PowerShell equivalent:

Remove-Item -Recurse -Force data\h2 -ErrorAction SilentlyContinue
New-Item -ItemType Directory -Force data\h2

A full lab reset deletes both:

business data
Spring Batch metadata

A normal application run resets only:

business data in processed_orders

This separation is deliberate.

5. Add the Business Table and Input CSV

Create src/main/resources/schema.sql:

DROP TABLE IF EXISTS processed_orders;
 
CREATE TABLE processed_orders (
    order_id VARCHAR(50) NOT NULL PRIMARY KEY,
    customer_id VARCHAR(50) NOT NULL,
    amount DECIMAL(19, 2) NOT NULL,
    currency VARCHAR(3) NOT NULL,
    order_tier VARCHAR(20) NOT NULL,
    processed_at TIMESTAMP NOT NULL
);

This file creates the business table:

processed_orders

It does not create Spring Batch metadata tables.

It does not drop BATCH_JOB_INSTANCE.

It does not drop BATCH_JOB_EXECUTION.

It does not drop BATCH_STEP_EXECUTION.

That means this file is responsible for the application’s domain output, not Spring Batch’s execution history.

The business table columns are:

order_id
customer_id
amount
currency
order_tier
processed_at

The input CSV will not contain order_tier or processed_at. Those values are created during processing.

Create src/main/resources/orders.csv:

order_id,customer_id,amount,currency
O-1001,C-001,249.99,USD
O-1002,C-002,1000.00,USD
O-1003,C-003,1575.50,USD
O-1004,C-001,35.00,EUR
O-1005,C-004,999.99,USD
O-1006,C-005,2500.00,KRW

Before writing Java code, predict the classifications:

`order_id`	`amount`	Expected `order_tier`
`O-1001`	`249.99`	`STANDARD`
`O-1002`	`1000.00`	`HIGH_VALUE`
`O-1003`	`1575.50`	`HIGH_VALUE`
`O-1004`	`35.00`	`STANDARD`
`O-1005`	`999.99`	`STANDARD`
`O-1006`	`2500.00`	`HIGH_VALUE`

The boundary case is 1000.00.

Because the rule is amount >= 1000, an order with amount exactly 1000.00 is HIGH_VALUE.

6. Add the Application Class and Row Models

Use or rename the generated application class as src/main/java/com/example/batchorders/BatchOrdersApplication.java:

package com.example.batchorders;
 
import org.springframework.boot.SpringApplication;
import org.springframework.boot.autoconfigure.SpringBootApplication;
 
@SpringBootApplication
public class BatchOrdersApplication {
 
    public static void main(String[] args) {
        SpringApplication.run(BatchOrdersApplication.class, args);
    }
}

This is the Spring Boot entry point.

It does not manually open the CSV file. It does not manually launch the writer. Spring Boot starts the application context, and Boot’s Batch support launches the configured job on startup.

If Spring Initializr generated a differently named application class, rename it or replace it with this one. Do not leave a second @SpringBootApplication class in the project.

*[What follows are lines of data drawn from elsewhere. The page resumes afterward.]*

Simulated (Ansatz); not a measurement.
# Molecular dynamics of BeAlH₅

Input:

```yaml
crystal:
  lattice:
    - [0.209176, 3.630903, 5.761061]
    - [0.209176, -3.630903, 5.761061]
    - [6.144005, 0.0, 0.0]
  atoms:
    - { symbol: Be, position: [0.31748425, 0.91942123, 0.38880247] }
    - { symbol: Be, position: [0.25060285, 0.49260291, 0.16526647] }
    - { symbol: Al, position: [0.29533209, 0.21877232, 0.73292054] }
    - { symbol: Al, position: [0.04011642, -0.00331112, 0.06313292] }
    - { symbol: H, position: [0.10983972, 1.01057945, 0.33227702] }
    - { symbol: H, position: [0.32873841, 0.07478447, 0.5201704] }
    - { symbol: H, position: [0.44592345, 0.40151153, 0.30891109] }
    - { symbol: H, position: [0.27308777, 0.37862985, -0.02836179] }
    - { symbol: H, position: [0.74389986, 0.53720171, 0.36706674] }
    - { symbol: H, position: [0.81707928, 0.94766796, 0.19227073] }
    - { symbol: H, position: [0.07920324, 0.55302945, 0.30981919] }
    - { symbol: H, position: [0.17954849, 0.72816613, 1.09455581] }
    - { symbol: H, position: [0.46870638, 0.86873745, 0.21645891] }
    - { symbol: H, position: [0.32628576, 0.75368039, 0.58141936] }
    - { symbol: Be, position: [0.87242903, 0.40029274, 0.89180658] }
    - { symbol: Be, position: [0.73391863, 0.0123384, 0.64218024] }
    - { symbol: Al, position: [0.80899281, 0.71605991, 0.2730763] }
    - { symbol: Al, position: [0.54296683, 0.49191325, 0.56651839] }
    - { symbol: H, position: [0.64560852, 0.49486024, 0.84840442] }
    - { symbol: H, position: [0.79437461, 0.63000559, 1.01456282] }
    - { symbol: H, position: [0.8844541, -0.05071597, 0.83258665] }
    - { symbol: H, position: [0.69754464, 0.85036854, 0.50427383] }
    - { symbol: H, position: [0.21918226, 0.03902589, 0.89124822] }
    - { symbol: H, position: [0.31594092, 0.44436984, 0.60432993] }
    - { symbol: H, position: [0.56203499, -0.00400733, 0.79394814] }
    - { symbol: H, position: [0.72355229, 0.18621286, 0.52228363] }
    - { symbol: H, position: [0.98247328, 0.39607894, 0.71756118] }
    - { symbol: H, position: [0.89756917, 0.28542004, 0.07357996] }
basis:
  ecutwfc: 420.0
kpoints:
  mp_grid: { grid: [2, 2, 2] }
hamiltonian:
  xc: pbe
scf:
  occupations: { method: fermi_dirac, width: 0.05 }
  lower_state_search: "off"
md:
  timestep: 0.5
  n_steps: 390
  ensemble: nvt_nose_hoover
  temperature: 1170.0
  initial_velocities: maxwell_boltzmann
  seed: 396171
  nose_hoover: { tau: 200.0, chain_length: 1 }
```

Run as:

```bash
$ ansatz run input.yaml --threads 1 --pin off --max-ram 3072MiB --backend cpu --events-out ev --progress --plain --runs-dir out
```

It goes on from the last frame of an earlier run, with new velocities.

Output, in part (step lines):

Create src/main/java/com/example/batchorders/model/OrderInput.java:

package com.example.batchorders.model;
 
import java.math.BigDecimal;
 
public record OrderInput(
        String orderId,
        String customerId,
        BigDecimal amount,
        String currency
) {
}

OrderInput is the shape of one input row.

It represents this CSV structure:

order_id,customer_id,amount,currency

The Java names use camelCase:

orderId
customerId
amount
currency

The CSV header does not automatically become Java properties. We will explicitly map fields in the reader.

Create src/main/java/com/example/batchorders/model/ProcessedOrder.java:

package com.example.batchorders.model;
 
import java.math.BigDecimal;
import java.time.LocalDateTime;
 
public record ProcessedOrder(
        String orderId,
        String customerId,
        BigDecimal amount,
        String currency,
        String orderTier,
        LocalDateTime processedAt
) {
}

ProcessedOrder is the shape of one output row.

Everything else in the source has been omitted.